Macdonald explores all sorts of things she is interested in, most of which are closely associated with nature. Birds' nests and birds' eggs, and whether or not it is right to collect these. The miracle of wild boars (don't, under any circumstances, tell a US naturalist this). Field guides. The meadow near her childhood home. Seeing migrating birds from a high-rise. Flying common black ants. Migraines, and how her inability to recognize the onset of a migraine is similar to apocalyptic thinking. Collecting mushrooms. Seeing solar eclipses. Trying to find life forms on Earth that might resemble those that could potentially live on Mars. Hares. Swan upping (you have to read the book to find this out, if you, like me, are American). Deer and the danger they pose to motorists. Falcons nesting in old towers. Swifts. Caged birds. Berries. Watching animals from a blind. And (and I love this) the numinous ordinary.
So much in such a short book.
“At times of difficulty, watching birds ushers you into a different world, where no words need to be spoken.”
“Later (swifts) gather higher in the sky...And then, all at once, as if summoned by a call or a bell, they rise higher and higher until they disappear from view. These ascents are called vesper flights....Vespers are evening devotional prayers, the last and the most solemn of the day, and I have always thought ‘vesper flights' the most beautiful phrase, an ever-falling blue.”
“Swifts aren't always cresting the atmospheric boundary layer at dizzying heights; most of the time they are living below it in thick and complicated air. That's where they feed and mate and bathe and drink and are. But to find out about the important things that affect their lives, they must go higher to survey the wider scene, and there communicate with others about the larger forces impinging on their realm....Not all of us need to make that climb...but as a community, surely some of us are required, by dint of flourishing life and the well-being of us all, to look clearly at the things that are so easily obscured by the everyday.”

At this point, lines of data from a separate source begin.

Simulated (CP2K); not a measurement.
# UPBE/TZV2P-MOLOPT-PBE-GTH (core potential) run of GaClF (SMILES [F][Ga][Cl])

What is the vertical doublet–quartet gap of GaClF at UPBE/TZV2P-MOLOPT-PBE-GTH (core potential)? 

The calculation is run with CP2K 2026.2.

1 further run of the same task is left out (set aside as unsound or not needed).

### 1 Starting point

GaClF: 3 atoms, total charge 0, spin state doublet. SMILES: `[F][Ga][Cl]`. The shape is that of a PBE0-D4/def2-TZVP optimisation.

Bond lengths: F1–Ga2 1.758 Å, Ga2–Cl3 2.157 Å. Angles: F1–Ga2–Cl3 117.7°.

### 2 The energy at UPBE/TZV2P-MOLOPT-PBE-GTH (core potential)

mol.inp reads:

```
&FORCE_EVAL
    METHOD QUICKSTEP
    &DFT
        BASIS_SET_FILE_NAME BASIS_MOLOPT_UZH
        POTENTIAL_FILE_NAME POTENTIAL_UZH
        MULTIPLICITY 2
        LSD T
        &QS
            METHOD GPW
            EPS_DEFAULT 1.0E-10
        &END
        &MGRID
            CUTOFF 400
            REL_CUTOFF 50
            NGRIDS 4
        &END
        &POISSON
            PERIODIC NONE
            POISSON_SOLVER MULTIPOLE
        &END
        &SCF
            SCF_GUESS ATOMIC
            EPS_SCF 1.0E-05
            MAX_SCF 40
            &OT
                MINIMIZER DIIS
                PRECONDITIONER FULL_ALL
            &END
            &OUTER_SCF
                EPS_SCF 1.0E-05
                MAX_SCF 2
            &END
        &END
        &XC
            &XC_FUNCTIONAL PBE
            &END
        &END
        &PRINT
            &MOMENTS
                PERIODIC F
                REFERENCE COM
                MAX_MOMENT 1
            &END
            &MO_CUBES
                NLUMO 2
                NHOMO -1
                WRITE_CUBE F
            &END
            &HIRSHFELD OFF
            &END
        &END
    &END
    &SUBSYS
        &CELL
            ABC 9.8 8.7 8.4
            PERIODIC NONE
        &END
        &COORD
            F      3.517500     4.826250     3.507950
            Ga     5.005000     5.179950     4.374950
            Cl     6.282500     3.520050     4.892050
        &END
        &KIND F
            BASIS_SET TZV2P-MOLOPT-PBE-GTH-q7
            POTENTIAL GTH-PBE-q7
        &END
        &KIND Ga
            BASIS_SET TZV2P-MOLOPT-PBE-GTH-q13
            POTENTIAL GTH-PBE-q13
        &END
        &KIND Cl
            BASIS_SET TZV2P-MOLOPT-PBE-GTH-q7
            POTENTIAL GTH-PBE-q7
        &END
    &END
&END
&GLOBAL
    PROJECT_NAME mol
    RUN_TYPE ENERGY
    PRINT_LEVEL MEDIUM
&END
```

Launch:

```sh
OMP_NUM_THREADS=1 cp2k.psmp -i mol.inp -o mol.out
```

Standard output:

“Nature reserves are places in which we can experience the past—the British environmentalist Max Nicholson once described them as outdoor living museums.”
“(T)he world is full of people busily making things into how they think the world ought to be, and burning huge parts of it to the ground, utterly and accidentally destroying things in the process without even knowing they are doing so. And that any of us might be doing that without knowing it, any of us, all the time.”